Age and experience no longer matters in sports

Tuesday

No matter what ends up happening in the World Series, experience never caught up with the Tampa Bay Rays. The pressures of September and October were right there and Upton and Longoria and Kazmir and the rest of ‘em met them head on. This season, age didn’t matter and let me tell you something, it might not matter ever again – in any pro sport.

That’s the feeling I got Saturday night as I watched Ohio State’s cocky superstar freshman Terrelle Pryor play flawless football for three quarters and almost upset one of the best teams in college football. Here was a kid, still in high school five months ago, that has had his every move followed for over a year now playing in front of 80,000 fans on primetime national television and handling himself like the senior he replaced a few weeks ago. His only mistake was trying to do too much; he fumbled while eyeing the end zone when he only needed a first down.

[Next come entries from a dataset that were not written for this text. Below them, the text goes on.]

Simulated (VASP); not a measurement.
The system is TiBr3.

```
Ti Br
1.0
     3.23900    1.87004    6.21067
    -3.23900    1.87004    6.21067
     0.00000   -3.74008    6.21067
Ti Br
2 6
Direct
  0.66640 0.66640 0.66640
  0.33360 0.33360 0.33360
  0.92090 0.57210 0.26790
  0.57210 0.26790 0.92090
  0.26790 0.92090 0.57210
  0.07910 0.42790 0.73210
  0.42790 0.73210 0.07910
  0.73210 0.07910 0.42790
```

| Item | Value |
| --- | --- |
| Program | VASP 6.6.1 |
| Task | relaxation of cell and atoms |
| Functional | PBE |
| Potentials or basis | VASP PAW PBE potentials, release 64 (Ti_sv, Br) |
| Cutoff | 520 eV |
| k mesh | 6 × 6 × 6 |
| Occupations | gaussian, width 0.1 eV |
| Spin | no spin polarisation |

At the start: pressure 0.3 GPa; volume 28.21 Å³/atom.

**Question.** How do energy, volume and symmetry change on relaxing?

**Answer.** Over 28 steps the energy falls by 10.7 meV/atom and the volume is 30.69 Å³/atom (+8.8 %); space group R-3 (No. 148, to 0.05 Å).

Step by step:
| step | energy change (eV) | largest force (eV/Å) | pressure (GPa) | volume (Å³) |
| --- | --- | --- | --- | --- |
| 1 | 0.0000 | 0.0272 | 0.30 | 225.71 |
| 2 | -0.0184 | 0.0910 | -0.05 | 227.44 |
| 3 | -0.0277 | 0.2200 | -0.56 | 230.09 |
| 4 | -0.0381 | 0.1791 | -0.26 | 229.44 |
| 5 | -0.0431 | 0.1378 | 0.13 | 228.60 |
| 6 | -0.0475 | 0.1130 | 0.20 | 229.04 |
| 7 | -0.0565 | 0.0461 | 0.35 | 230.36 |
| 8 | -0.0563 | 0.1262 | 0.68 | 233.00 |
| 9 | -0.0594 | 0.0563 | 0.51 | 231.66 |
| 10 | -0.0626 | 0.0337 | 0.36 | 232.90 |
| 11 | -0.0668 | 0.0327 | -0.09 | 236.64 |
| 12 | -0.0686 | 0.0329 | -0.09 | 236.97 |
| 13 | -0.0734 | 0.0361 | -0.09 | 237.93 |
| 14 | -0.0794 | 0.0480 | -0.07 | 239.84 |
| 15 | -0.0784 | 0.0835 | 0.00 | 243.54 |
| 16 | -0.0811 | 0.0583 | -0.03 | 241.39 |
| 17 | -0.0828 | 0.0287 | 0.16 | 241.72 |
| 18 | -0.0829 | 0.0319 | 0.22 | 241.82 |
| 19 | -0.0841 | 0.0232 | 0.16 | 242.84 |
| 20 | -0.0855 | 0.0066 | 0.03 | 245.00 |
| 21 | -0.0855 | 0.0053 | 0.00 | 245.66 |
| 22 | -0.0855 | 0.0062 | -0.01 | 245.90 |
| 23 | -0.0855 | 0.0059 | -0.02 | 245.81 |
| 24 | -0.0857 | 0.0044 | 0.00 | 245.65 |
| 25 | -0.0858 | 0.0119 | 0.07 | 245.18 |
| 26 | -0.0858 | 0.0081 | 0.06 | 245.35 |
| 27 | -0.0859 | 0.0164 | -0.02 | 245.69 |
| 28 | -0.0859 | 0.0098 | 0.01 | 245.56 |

You can bet Pryor will be hardened by this experience and the constant scrutiny he’ll continue to receive before he ends up in the NFL three or four years from now. Think he’ll be ready for a wild card weekend in January? And that’s just football. In baseball and basketball, guys like Upton and Kazmir and of course, LeBron, were considered prodigies before they could even define prodigy. These players are already ranked with their peers by 11 years old. Imagine that, a kid not old enough to play on a big diamond getting called the next Ken Griffey Jr.

Late season pressure isn’t close to what some of the young Rays have faced. Upton and Kazmir represented their country before finishing high school. Today’s star high school athlete is playing for national championship in front hundreds of scouts every weekend in some AAU tournament. Longoria was on a national team in college and was the MVP of the Cape Cod League, the most prestigious summer league in the country.

Tampa Bay has followed a trend that was probably set by LeBron, who single-handedly led his team to the NBA playoffs at 20 years old. They weren’t going to collapse because they were too young to handle to veteran Red Sox or Yankees. 162 games are nothing when you probably played 250 a year from the time you were 16. Of course, a World Series, NBA Finals or a Super Bowl means a lot more than any youth championship. But the point is that young teams like the Rays and all the young athletes of today are facing a lot more pressure at a much younger age. Once they make it the pros, they are trying to prove themselves to whom, the media and the fans?

In high school and college, it’s about showing the people who really matter that you belong -the scouts.

You tell me who’s under more pressure.

1 comments:

Rad 3:24 PM, October 29, 2008  

nice post, I completely agree that youth and athleticism has taken over these days. I think most of it has to do with the crackdown on amphetimine use, which probably helped the older players more than we know. Youth has been served as evidence by the amount of young talent in this years World Series. The NBA seems to be following suit as well, with the rise of the Portland Trailblazers and the Hornets.